Thursday, August 18, 2016

The Further Adventures Of Indiana Jones #14: It’s always been David Mazzucchelli’s world, I just didn’t know it.

David Mazzucchelli is a comics genius. Everybody knows this.

His work on Daredevil and Batman comics in the late eighties was absolutely superb, with sparse, clear action scenes, and characters full of weight, both dramatic and physical. He could have done anything after that and, brilliantly, forged his own path into art comix, with the complex adaption of City of Glass, and the vast Asterios Polyps.

There are some lengthy gaps between his big projects, but Mazzucchelli's work is worth the wait. Everybody knows this. I even knew it before I had any idea who he was.

Before he was a stone-cold genius, Mazzucchelli was another jobbing comic artist, and took any assignment he could. After getting his foot in the door at Marvel, his name would pop up on issues of Master of Kung Fu or X-Factor. And in 1984, he did an issue of the Indiana Jones comic that Marvel was publishing at the time.

He only did one issue, before moving on to do Batman: Year One or something. It was just another job and I’d be surprised if he even remembered doing it. But that issue blew my freaking mind.

I had a brief obsession with Marvel’s Indiana Jones comics around the time of Temple Of Doom, but because I was a poor kid on the arse end of the world, I could only get my small, sweaty hands on a few issues. When I did, I would literally read them to pieces.

The 14th issue of the Further Adventures of Indiana Jones was one of them, and I must have read it a hundred times when I was a kid, until it was burned into the deepest recesses of my memory. It was exciting and a bit spooky and had a great Bret Blevins cover (Blevins would later adapt the Last Crusade movie), and it was almost the perfect Indiana Jones comic.

Mazzucchelli’s art was – as should be expected for a eager newcomer - pretty generic under 'The Saint's' inks, and there wasn’t much sign of the crazy genius that the artist would become. But he had a great sense of pacing, right from the start, and there are certainly premonitions of the intense, exciting action scenes he would craft later in the decade.

Indy leaps through flaming bridges, dodges falling boulders in the rain, swings across precarious cliff faces, and narrowly avoids getting his head taken off by an ancient sword swung by Pondexter The First. It’s a Marvel comic from the eighties, so it’s full of wordy exposition, but it still rocks along at a fair clip, and the artist still gets to do creepy, quiet moments, full of shadow and expectation in an empty resort in a thunderstorm. There's even room for a tiny bit of romance.

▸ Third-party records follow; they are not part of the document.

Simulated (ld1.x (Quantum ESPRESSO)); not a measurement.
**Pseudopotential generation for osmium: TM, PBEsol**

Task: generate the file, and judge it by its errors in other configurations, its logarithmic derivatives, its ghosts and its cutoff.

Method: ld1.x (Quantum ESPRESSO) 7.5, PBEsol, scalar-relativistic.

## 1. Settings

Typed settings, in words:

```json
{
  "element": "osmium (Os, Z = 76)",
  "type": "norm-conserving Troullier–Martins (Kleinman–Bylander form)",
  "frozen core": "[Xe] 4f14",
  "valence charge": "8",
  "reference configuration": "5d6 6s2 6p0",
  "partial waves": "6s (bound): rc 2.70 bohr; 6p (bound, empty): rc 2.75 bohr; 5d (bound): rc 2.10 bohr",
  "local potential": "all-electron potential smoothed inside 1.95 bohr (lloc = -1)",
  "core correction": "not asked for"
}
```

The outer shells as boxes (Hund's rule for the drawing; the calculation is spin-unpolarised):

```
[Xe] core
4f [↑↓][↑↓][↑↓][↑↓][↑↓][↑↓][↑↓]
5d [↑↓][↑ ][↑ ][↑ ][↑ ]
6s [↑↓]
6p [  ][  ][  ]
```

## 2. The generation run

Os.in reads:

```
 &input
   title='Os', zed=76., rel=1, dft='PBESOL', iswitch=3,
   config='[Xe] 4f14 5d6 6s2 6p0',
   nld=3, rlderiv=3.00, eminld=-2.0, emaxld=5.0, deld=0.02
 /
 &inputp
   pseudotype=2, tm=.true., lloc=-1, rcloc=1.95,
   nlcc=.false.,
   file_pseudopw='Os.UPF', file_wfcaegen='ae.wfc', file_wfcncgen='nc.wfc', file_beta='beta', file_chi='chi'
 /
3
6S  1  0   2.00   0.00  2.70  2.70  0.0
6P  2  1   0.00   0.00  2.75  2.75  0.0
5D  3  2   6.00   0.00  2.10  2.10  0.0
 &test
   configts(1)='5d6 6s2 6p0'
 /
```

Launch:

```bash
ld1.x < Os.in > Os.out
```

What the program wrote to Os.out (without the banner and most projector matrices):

I just read this little comic for the first time in more than 25 years, and it’s still a cracker of an Indiana Jones story. With a straightforward plot of possession from the horrifically underrated David Michelinie, it’s a neat little one-off.

And I had no idea that it was Mazzucchelli's art that I had enjoyed so much, all those years ago. He was still finding his voice as an artist, but he was getting there.

Of course, when I read it back in 1984, I had no idea it was a one-off, and thought it was the most important Indiana Jones comic ever, and I spent years wondering what was the ghost Marion might had seen. Discovering later on that it was just a random fill-in that didn’t really mean anything was a full-blown existential crisis for a while.

But even if it is just a fill-in, it's a swift little adventure with some promising early art from a modern master of the form.

It's always worth finding, or rediscovering, little archeological treasures like that.